Cats (2019) Movie Review

I am not overly familiar with Andrew Lloyd Webber’s feline musical Cats, but I gather that the 2019 film adaptation from Tom Hooper is fairly loyal to the subject matter. Victoria (Francesca Hayward), a young white-haired cat, is thrown violently from a car and finds herself in London streets populated with other cats. She just so happens to be arriving on the day of the Jellicle Ball, an annual event where jellicle cats compete in the Jellicle Choice, which allows one lucky jellicle cat to ascend to a new jellicle life in the “Heaviside Layer.”

I cannot confidently tell you what “jellicle” means.

Cats is, to put it kindly, hard to watch. The humanoid manifestations of these cat characters, rendered in CGI but maintaining the general visages of the performers’ faces, has been memed to death since the trailer for the film dropped. And for good reason. It looks unseemly, not quite uncanny yet deeply unsettling in its blending of human and feline features.

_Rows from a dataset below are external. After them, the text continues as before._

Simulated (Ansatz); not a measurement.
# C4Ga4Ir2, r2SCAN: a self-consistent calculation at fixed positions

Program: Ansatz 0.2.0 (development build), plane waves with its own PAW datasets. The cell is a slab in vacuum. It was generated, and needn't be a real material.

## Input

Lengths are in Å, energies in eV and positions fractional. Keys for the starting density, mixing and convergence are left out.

Although, it is not merely the case that Hooper’s Cats is a visual effects experiment gone wrong in what would otherwise be an acceptable musical adaptation. It is not particularly pleasant to listen to, either. By the time we get to Jennifer Hudson nailing “Memory” as the ostracized Grizabella, we have already heard so many clunky arrangements and gaudy choreography in the song and dance numbers that it is difficult to be invested in Hudson’s moment. (It is worth mentioning that there is one other honorable mention song, and it is Ian McKellen’s “Gus: The Theatre Cat,” a song which McKellen beautifully sells as the heartbreaking swan song that it is).

And even “Memory,” arguably the biggest musical flourish in the entire show, is botched by poor mixing, as Hudson is almost drowned out by orchestra at the apex of the song.

There are small touches that Cats has going for it. The sets are inventively designed, for one. Idris Elba, until he starts singing, is a highlight. But for every asset the film picks up, it produces numerous obstacles to enjoyment. Rebel Wilson is a cat with fake fur and human clothes underneath(?). Cockroaches with human faces march onto a cake in a truly grotesque display. Many times, the computer graphics ebb and flow in unnatural ways, particularly in the areas around the actor’s faces (if you focus on the forehead, you can see the visual glitches in every scene).

Apparently this latter point is something the studio “improved” upon after the film’s release, and Universal is in the process of re-sending hard drives of the film to theaters across the country. Unfortunately for Universal, this Pandora’s box of visual horrors cannot simply be resealed with a quick fix. The studio released an unfinished film with nightmarish visual effects, and they are paying the price.

As for me, I won’t be cashing in to see the new and improved Cats anytime soon.